Nope that's the case. There's only 160 pipelines, so you can have 160 threads feeding those 800 "cores" as long as the program can pack them together in an VLIW instruction, but it's not exactly the same and requires a lot of anticipation, not always posible. In fact almost never posible.
I'm not compating the SPs to x86 cores in any way, I don't know how did you come up to that conclusion.
Because of the VLIW nature of the SPs you could potentially make an engine that only works with 5 wide VLIW instructions and then you could potentially fill all the "cores", but that engine would not work on Nvidia cards or pre R600 Ati cards, not to mention it would not be profitable to do so and DirectX has no such functionality so you would have to make your engine entirely on HLSL. Still filling the 5 ALUs with something relevant to do would be very very difficult.
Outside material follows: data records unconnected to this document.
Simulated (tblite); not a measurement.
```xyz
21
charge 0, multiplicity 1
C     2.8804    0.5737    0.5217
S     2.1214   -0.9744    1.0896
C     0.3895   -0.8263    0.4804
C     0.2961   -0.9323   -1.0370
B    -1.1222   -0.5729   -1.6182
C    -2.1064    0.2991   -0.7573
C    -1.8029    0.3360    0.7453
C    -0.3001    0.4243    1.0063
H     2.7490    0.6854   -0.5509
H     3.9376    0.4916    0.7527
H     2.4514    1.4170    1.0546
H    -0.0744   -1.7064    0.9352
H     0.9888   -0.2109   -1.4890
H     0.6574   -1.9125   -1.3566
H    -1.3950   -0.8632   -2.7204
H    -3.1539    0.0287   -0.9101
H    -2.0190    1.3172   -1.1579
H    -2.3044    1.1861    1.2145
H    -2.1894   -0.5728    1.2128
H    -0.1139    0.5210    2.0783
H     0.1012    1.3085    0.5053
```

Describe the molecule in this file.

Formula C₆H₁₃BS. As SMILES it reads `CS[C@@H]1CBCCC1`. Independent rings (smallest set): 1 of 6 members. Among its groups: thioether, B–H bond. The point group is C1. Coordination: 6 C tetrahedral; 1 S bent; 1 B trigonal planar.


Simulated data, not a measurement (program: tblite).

http://perspectives.mvdirona.com/2009/03/18/HeterogeneousComputingUsingGPGPUsAMDATIRV770.aspx
On general computing you will not see that typical usage of 4.2 and will be closer to 1 most times than not and hence the real Gflops on the Ati cards with this design is 1/5th or 2/5th of the peak throughoutput.
Also when a special function must be calculated you loose one of those ALUs (the fat one) for many clocks (probably you loose the entire SP), whereas the Nvidia card can do both the SF and the ALU operation and this is not the famous dual-issue, it can always be done as long as the SF function and the thread being executed in the ALUs were issued in a different clock.